In the light of the Supreme Court’s orders, the Election Commission of Pakistan on Thursday announced delimiting constituencies and starting door-to-door verification of voters’ lists in Karachi, with the help of the army.
The ECP also decided to deploy the army personnel inside and outside polling stations in Karachi.
Addressing a press conference after a meeting of the commission, ECP Secretary Ishtiaq Ahmed Khan said, “The army will be deployed inside and outside polling stations during the next general elections. The ECP has made a decision to deploy the army at all polling stations in Karachi and FATA, while it will also be deployed at polling stations in sensitive areas of Khyber Pakhtunkhwa and Balochistan.”
“The ECP has already written letters to the defence secretary and Corps Headquarters (Karachi) for security at 80,000 polling stations in the city on the election day and the provincial election commission will remain in constant contact with them on the subject,” Khan said.
He said door-to-door verification of voters in Karachi would start from December 17 which will take about a month. Then NADRA would verify the lists and the entire process would be completed within 65 days, he added. He said there were 8.6 million voters in Karachi.
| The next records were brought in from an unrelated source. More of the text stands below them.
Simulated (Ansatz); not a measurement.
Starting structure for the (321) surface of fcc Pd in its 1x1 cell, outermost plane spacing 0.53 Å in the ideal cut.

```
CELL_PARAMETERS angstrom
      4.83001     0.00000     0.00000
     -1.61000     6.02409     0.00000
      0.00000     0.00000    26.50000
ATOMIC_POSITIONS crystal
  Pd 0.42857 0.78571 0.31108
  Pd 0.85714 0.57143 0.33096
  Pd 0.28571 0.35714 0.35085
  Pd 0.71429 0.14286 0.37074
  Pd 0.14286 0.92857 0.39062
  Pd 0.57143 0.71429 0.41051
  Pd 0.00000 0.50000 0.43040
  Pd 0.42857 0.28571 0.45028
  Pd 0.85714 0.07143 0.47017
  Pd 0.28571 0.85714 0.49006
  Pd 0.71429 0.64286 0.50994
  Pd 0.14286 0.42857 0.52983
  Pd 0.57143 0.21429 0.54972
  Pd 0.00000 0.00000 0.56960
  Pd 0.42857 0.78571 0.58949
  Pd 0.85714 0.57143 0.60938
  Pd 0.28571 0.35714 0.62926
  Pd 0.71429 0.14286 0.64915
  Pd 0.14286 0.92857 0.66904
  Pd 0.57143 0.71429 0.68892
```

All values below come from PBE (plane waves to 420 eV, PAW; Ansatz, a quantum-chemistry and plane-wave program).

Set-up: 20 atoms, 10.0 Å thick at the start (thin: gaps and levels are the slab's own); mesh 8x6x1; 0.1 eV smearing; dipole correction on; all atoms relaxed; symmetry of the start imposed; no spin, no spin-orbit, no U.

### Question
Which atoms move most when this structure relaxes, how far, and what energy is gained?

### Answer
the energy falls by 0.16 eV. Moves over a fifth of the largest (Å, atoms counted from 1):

Talking about complaints of rigging during by-elections in Punjab and Sindh, the ECP secretary said the commission received general complaints but none under Section 103-AA of the Peoples Representatives Act.
He said the impression that the ECP had done nothing to bring to book persons involved in display of arms and firing in the by-elections was wrong. “We have written to the provincial governments and FIRs have been registered against the culprits and most of them have been arrested”, he added.
Khan said the prime minister visited the ECP’s head office to consult matters related to possible time of next elections but no specific date was discussed. “The present assemblies will get dissolved on March 16, 2013 but if the government dissolves the National Assembly before that time, ECP will have 90 days for the next general elections,” he said.
He said the ECP would hold a meeting on January 2, 2013, with the federal and provincial governments to discuss law and order related issues with them.
Earlier, in the ECP meeting, chaired by Chief Election Commissioner (CEC) Fakhruddin G Ebrahim, and attended by ECP members and all four provincial election commissioners, the commission directed Sindh Election Commissioner Sono Khan Baloch to submit a proposal of delimitation of Karachi’s constituencies. He was given 15 days to carry out the job. A source in the ECP said after receiving the Sindh CEC’s proposal, the commission would hold detail deliberations on it. It was said once the proposal was approved by the commission, the entire process of delimitation in Karachi would likely be completed in one month.